Assume a table where the first column consists of nondescript things. Then assume that, in some unnamed/undocumented/purpose-less process, those things switch between different nodes at different steps (blocks) in the process:
Thing# Step 1 Step 2 Step 3 Step 4
1 Node 1 Node 1 Node 2 Node 4
2 Node 1 Node 3 Node 2 Node 4
3 Node 3 Node 3 Node 3 Node 3
4 Node 2 Node 3 Node 2 Node 3
5 Node 3 Node 2 Node 2 Node 3
6 Node 4 Node 3 Node 2 Node 3
7 Node 4 Node 3 Node 2 Node 2
8 Node 4 Node 4 Node 3 Node 1
9 Node 3 Node 1 Node 2 Node 3
10 Node 3 Node 1 Node 2 Node 4
After copying/pasting the above into RAWGraphs input box, selecting “Alluvial Diagram”, and then finally dragging/dropping each step into place, you should arrive at the following:
The 4 vertical (disjointed) black lines are the blocks, and all of the nodes are labeled. The auto-colored alluvial streams connect each node, shifting in thickness to reflect node weight changes between block. Pretty awesome… albeit generic.
Enter the much more interesting and tangible material that is Game of Thrones. Recalling back to the section-header, we sort of had to cover the Structuring of the data first, but are now on to the Sourcing. Nothing fancy here. I simply went to GoT’s IMDb cast list, click-dragged the 740+ rows from Peter Dinklage on down to Noah Syndergaard (ha), and then copy/pasted it all into an Excel sheet (use Paste Special → Unicode unless you want to crash Excel with headshots). I also had to manually add rows for the dragons & direwolves, given their cgi-driven lack of IMDb credits. It took a bit of cleanup from there, which you can see here under the “Col_split” tab in one of my working files.
Once I had the names and episode counts parsed out, I added new columns for my blocks: “Origin”, “Starting Affiliation”, and then several more for “Affiliation at End of” each season. I used the term affiliation here because I thought allegiance is too strong a term for many of the best characters. Case-in-point:
Within each block, I assigned the node-values based on whatever leader, house, or other faction/status that I thought the character was primarily affiliated with at the end of each season. This included the status of being Deceased, an unsurprisingly common “affiliation.”
Consistent with la famiglia take on the show’s popularity, I used the “Origin” values to point back to the Major Houses that most of the characters came from. Across all blocks, I used generic “Other” categories (split by the show’s two fictional continents) to represent affiliation with smaller, more niche groups, or for those who’s status and whereabouts are straight-up unknown. Again, I assigned all of these based on my own viewing of the show, so I’m sure there are plenty of mis-interpretations and outright errors. Super-fans: if you find any that are particularly egregious, please don’t kill me (or worse).

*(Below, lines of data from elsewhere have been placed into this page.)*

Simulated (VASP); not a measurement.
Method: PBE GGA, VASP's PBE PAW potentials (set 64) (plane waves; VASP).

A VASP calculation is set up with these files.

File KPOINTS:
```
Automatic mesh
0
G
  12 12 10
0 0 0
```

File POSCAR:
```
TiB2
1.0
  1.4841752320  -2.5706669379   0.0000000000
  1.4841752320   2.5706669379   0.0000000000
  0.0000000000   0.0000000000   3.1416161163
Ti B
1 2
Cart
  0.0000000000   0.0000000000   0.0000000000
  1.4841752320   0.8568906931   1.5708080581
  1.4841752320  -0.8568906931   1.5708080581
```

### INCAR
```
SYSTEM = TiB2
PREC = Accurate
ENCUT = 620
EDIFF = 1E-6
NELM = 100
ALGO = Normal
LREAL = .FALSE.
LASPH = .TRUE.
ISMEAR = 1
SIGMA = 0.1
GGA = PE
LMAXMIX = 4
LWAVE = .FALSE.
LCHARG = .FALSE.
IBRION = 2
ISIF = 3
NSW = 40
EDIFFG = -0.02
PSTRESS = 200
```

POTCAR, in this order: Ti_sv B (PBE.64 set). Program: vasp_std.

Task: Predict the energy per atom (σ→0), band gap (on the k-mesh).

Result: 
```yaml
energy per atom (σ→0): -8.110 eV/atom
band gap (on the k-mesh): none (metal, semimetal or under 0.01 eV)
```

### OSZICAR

Making the Alluvial diagram
Ultimately, I came up with a “clean” and complete table of some 480+ rows. I stopped short of categorizing all the characters because it became a bit time consuming, and otherwise I didn’t see much relevancy in the affiliations of “Brothel Child #2” or “King’s Landing Rioter” numbers #1- #3 (real characters, look ’em up). Once ready, I simply copy/pasted the table into RAWGraph’s input box and then went on to quickly configure the chart:
After adjusting all the width and height values, I made sure that the Sort by parameter was set to Size. As you can see above, I used the “Episodes” column because I thought that each character’s individual alluvial band should be proportional to his or her importance to the show. Also, the tool allows you to manually select colors for each alluvial band segment, but I left them alone because I think the auto-selections look pretty good.
While configuring all of this, I would occasionally notice errors that had to be fixed back in the original table. A bit annoyingly, I found that the chart, Steps, and Size selections reset after each new copy/paste. However, any inconvenience from that is more than made up for by how ridiculously easy RAWGraphs is to use in the first place.
Finishing the Infographic in Lucidcharts
The .png output from RAWGraphs is easy to load into Lucidcharts by either manual selection or drag-and-drop, and even retains its transparency setting (“Links Opacity” attribute). Once the diagram was in, it was super easy to build, shape, and arrange all of the other infographic elements around it. Within the Page Settings sidebar, you’re able to quickly fine-tune the grid, guide, and snap settings, minimizing the time you’d otherwise be spending extra clicks on “Align to”:
Lines and arrows are generally easy to create and manipulate as well. Hovering your mouse around the edge of any given figure reveals a red dot: clicking and pulling these will result in an arrow, or what ever your default line is (to set the default line, just adjust the line settings when no shapes are selected). For curved lines, the point-direction handles illuminate when you click it, allowing you to immediately change the curve shape without having to right-click or use any other additional keystroke to initiate edits.
Another nice feature is Lucidchart’s Upload Font capability. After finding a free approximation of GoT’s ultra-cool title font, it took just a few clicks to bring it in through the Font Manager:
While taking the above screenshot, I just realized that the author had even mapped the actual logo to “SHIFT + 3” (the one with the T-stroke covering the whole of “Thrones”). Mine in the title was just spelled out. Oh well, too late to change now.
Lastly, I’ve come to really appreciate Lucidchart’s “Download as” options:
Though not relevant here, I routinely use the “PNG with transparent background” option. Additionally, if you need back-compatibility or the option to send your works-in-progress via email, “Download As → Visio (VDX)” is very handy. After someone’s Visio edits, vdx files can be easily re-uploaded with the “Import → Import Visio” option on the main “Documents” page.
All-in-all, I had a lot of fun making this, and really enjoyed following the shifting flows of Game of Thrones character affiliations in the output diagram. As a fan of the show, some of them were really interesting to spot and follow along with [SPOILERS again, but if you’ve made it this far, come on…]:
- The degree to which each Major House comprised/contributed to the Night’s Watch from “Origin” to “Starting Affiliation”
- Jon Snow and (per my interpretation) The Mountain’s movements to-and-from the Deceased nodes.
- One of the dragons going over to the Night King.
- The Deceased category itself growing laughably dominant by the most recent season.
And there are probably many more that I’ve failed to note here. Regardless, I hope you enjoy the diagram as much as I did, and hope you find these RAWGraphs and Lucidchart tips useful as well. Both tools provide a ton of fun and easy-to-use charting capabilities that should be enormously useful in your day-to-day. Thank you so much for reading. I wish you good fortune in the diagramming efforts to come.